KMS access is granted by either environment variables or by authorizing the instance itself. Either way, if the instance is compromised, then so is access to KMS. So unless your threat model involves preventing the government from looking at your data through some theoretical sophisticated physical attack, then your primary concerns are likely the same as running a box in another physically secure ___location. So the same rules of needing to design your encryption scheme to minimize blowout from a complete hostile takeover still apply.
An attacker gaining temporary capability to encrypt/decrypt data through a compromised instance is painful. An attacker gaining a copy of a private key is still an entirely different world of pain.
Painful is an understatement. Keys for sensitive customer data should be derived from customer secrets either way. Almost nobody does that though, because it requires actual forethought. Instead they just slap secrets in KMS and pretend it's better than encrypted environment variables or other secrets services. If an attacker can read your secrets with the same level of penetration into your system, then it's all the same security wise.
There are many kinds of secrets that are used for purposes where they cannot be derived from customer secrets, and those still need to be secured. TLS private keys for example.

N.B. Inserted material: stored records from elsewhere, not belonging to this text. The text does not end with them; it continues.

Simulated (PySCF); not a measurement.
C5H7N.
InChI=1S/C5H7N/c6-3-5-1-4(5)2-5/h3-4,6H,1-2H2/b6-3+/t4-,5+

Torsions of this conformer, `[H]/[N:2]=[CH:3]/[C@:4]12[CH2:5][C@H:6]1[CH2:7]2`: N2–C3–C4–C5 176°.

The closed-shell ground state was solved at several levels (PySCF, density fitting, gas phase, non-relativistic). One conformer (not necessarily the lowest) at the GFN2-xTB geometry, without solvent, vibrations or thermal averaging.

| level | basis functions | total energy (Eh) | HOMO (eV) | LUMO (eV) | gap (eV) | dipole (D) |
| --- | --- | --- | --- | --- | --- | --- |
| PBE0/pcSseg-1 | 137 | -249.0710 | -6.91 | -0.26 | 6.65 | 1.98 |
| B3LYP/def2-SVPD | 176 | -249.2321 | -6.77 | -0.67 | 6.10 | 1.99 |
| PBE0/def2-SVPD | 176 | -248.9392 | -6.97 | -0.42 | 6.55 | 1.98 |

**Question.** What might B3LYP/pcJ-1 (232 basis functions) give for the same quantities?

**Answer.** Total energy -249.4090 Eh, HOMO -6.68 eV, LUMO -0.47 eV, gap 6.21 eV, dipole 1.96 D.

I do disagree on the second part - there’s a world of a difference whether an attacker obtains a copy of your certificates private key and can impersonate you quietly or whether they gain the capability to perform signing operations on your behalf temporarily while they maintain access to a compromised instance.
It's all unencrypted secrets from perspective of an attacker. If they somehow already have enough access to read your environment variables, then they can definitely access secrets manager records authorized for that service. By all means put secrets management in a secondary service to prevent leaking keys, but you don't need a cloud service to do that.